Coriolanus (1959)


Peter Hall joined the Royal Shakespeare Company as director at the end of the 1958 season. As well as administrating the company through a difficult period of restructuring of Arts Council funding, allowing the company to retain its independence in the process, Hall sought to subvert the naturalistic approach to Shakespeare that dominated theatre since the 1940s. In Hall’s view, in attempting to bring Shakespeare’s language closer to that of real life, the shape and colour of Shakespeare’s prose was destroyed. As such, he championed an approach to text that accentuated, rather than reshaped, Shakespeare’s prosody. In his willingness to revel in the lyricism of the original text, Hall presented a notable departure from the more integrative and gestural conceptions of Shakespeare adopted by his predecessors. ‘Coriolanus’ was his first production with the company.

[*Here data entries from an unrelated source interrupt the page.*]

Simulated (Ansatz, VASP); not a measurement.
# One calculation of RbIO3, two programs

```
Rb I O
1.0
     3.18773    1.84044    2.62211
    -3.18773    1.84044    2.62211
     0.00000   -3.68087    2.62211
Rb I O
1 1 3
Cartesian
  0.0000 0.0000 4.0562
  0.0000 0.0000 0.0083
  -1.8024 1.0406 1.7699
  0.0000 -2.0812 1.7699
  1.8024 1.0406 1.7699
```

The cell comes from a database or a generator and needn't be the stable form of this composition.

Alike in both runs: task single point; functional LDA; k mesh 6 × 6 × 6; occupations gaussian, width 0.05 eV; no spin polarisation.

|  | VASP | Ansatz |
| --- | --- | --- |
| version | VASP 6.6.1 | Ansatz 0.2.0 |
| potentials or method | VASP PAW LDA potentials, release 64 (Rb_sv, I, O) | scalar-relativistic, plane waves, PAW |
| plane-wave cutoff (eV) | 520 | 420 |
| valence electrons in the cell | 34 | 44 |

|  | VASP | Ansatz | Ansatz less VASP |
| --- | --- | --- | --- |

‘Coriolanus’ followed both the extensive refurbishment of the theatre and the acquisition of new sound technologies – what Roberto Gerhard referred to as the company’s own “radiophonic workshop”. Indeed, Gerhard was sought for his input on the establishment of these facilities, advising production manager Desmond Hall on the purchase of two reflectograph tape machines and a record turntable, with Hall stating his desire that the facilities should “enable producers and composers to have all the mechanical facilities they require for making special effects, including music concrète.”

As Peter Hall sought to highlight the expressivity of Shakespeare’s native prose, Gerhard’s instinct seems to give him the room to do so, eschewing the complex polytonal and lyrical writing of his previous scores. A significant departure from the excesses of something like his ‘King Lear’, ‘Coriolanus’ blurred the boundaries between composition and sound design creating, on one hand, mostly percussive and arpeggiated themes for a small brass ensemble and percussion and, on the other, electronic noises for battle scenes and crowd noises. These materials were all recorded to tape and played back live to performance on the theatre’s Panatrope tape machine. This playback was highly coordinated, with the script marked up with extensive “on” and “off” instructions, and a panning cue for each of the scene transitions, suggesting that this use of prerecorded material and performative spatialisation was employed to effect a sense of “scenic realism”. As such, ‘Coriolanus’ is one of Gerhard’s more simple works for the theatre, a score that accentuates the production through understated music and a consideration of the dramatic potential of noise.

510Electronic sound assemblages by Roberto Gerhard, potentially related to his soundtrack to ‘Coriolanus’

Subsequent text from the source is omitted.